If I have a home, then I guess I'm here. For quite a long time, I've been confused about the idea of home. I've moved around, rejected past lives, put "do not disturb" signs outside of apartments - constantly just visiting.
I guess it's more or less just whining. It's nice when I have friends around to tell me to shut up. But it would be nice to enter a room, smile, throw my coat onto a comfortable brown chair (that matches the rest of the interior design), and say "I'm home."

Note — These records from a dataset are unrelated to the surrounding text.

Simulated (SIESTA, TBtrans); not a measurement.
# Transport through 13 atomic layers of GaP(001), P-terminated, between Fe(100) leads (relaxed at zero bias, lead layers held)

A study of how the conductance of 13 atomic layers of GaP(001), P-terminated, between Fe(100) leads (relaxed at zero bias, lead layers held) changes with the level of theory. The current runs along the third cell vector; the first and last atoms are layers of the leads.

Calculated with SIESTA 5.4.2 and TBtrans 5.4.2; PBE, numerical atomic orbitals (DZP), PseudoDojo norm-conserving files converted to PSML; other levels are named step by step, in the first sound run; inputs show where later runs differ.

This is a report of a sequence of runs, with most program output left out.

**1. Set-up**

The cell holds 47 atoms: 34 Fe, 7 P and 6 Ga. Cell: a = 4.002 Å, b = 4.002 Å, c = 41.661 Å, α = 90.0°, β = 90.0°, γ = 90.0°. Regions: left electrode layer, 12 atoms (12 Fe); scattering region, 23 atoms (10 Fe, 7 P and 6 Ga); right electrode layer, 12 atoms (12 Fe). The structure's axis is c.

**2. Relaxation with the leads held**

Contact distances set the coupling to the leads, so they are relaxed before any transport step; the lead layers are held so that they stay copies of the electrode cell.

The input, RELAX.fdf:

Tonight I'll be spending the night in my bed. Big deal, right? Well - it will be for the second night in a row. I haven't spent the night in the same bed for consecutive nights in quite a long time. Before I kick my blankets around in a futile effort to sleep, I'm sitting on my patio. At my home.
Being outside has gotten me thinking. I've been a lot of different places in the past few months. There is one defining characteristic that links all of them - being outdoors. Here are some portraits:
North Bimini, The Bahamas - -
The doors to the balcony are odd. They are large, sliding glass doors. They have complex curtains, and I get lost in them several times. There are two sliding doors, on the right and left. They close in the middle. It is like a puzzle, and if you don't solve it correctly, your punishment is crisp Carribbean air. Outside I lean back in my chair, putting my legs up on the guardrail. To the east I can smell the ocean, bluer than the eyes of any girl I'll never fall in love with. Behind me, to the west, I imagine I can throw a stone and hit the water. I would have to have a very strong throwing arm, but I like to believe with an operation it would be possible. Or if I had an accident like that kid in "Rookie of the Year." But I shake my head from my inane thoughts, and realize - I am in The Bahamas. Dusk is settling in, and I take one long last whiff before I unsuccessfully try to open the doors and curtains.
Manhattan, New York - -
The sun is setting to the west, over the Hudson River. It's powerful beams cast rays onto the 29th floor, illuminating the emerald green exterior of the building, making everything brighter than it should be. It's a huge balcony - it stretches wide, with arms open. You can go to the edges and gaze out to the south - towards Long Island, or the north - towards Central Park. People are out here. It's hard for them not to smile. I think the percentage of happy people on a 29th story balcony in Manhattan has to be pretty high. I'm not sure of this, because I have never taken a survey, but I am speculating.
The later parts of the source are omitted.